Page 1 of 1

Reset SMART counters OCZ Solid-2 64-GB? (Indilinx Barefoot)

Posted: July 28th, 2014, 13:57
by cgallery
I'd like to reset the SMART data on an OCT Solid-2 64-GB.

I got the drive for free, but it had old firmware and wouldn't do anything. It DID allow me to upgrade the firmware, though. So I upgraded the firmware and now the drive works great.

But the SMART shows all sorts of problems, and says the drive is at EOL (End of Life). Is there a way to reset the smart?

I found a forum that kept referring to D-Flash (maybe meaning destructive flash). I cannot find anything like that anywhere.

Drive uses Indilinx Barefoot controller.

Re: Reset SMART counters OCZ Solid-2 64-GB? (Indilinx Baref

Posted: July 29th, 2014, 15:23
by labtech
"End of life" status indicates the flash is worn out. Updating the firmware and clearing SMART values will not change the real condition of the media. It will fail again sooner than later.

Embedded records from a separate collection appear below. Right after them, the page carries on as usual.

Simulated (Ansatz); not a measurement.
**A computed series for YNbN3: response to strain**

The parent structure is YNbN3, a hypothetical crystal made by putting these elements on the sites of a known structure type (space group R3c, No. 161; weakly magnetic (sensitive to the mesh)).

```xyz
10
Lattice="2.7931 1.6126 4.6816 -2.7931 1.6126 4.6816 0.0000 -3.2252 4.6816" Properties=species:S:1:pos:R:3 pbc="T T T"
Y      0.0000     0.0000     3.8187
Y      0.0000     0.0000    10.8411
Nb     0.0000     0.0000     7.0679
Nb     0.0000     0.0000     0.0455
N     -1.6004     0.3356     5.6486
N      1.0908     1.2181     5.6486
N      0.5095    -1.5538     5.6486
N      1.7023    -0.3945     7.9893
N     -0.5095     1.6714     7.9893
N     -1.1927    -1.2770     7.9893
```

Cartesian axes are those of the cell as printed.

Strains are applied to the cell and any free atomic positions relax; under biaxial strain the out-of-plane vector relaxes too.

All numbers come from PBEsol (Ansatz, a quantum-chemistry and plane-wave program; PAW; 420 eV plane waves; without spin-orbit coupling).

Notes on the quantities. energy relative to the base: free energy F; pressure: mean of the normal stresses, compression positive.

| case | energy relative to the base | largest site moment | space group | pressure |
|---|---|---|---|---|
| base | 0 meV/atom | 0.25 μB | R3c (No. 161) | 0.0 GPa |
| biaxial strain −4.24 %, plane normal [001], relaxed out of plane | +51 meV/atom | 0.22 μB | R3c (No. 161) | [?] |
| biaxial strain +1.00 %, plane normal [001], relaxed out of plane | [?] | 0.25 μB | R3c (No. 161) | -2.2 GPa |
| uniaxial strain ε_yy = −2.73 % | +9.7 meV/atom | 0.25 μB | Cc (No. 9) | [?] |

Not safe to put data on it.

Best for experimentation.

Re: Reset SMART counters OCZ Solid-2 64-GB? (Indilinx Baref

Posted: July 29th, 2014, 16:17
by cgallery
labtech wrote:"End of life" status indicates the flash is worn out. Updating the firmware and clearing SMART values will not change the real condition of the media. It will fail again sooner than later.

Not safe to put data on it.

Best for experimentation.


Right, but erasing/resetting the SMART is part of my experimentation. I did the firmware upgrade about six months ago and the drive is used in a beater notebook, nothing important ever goes on it.

The trick seems to be doing the destructive firmware update, rather than the non-destructive. But I can't find the destructive one, it seems OCZ was sold (to Toshiba) and the website reorganized and a lot of the stuff that was previously available is now gone.

Oh well...

Re: Reset SMART counters OCZ Solid-2 64-GB? (Indilinx Baref

Posted: July 29th, 2014, 16:26
by fzabkar
cgallery wrote:... it seems OCZ was sold (to Toshiba) and the website reorganized and a lot of the stuff that was previously available is now gone.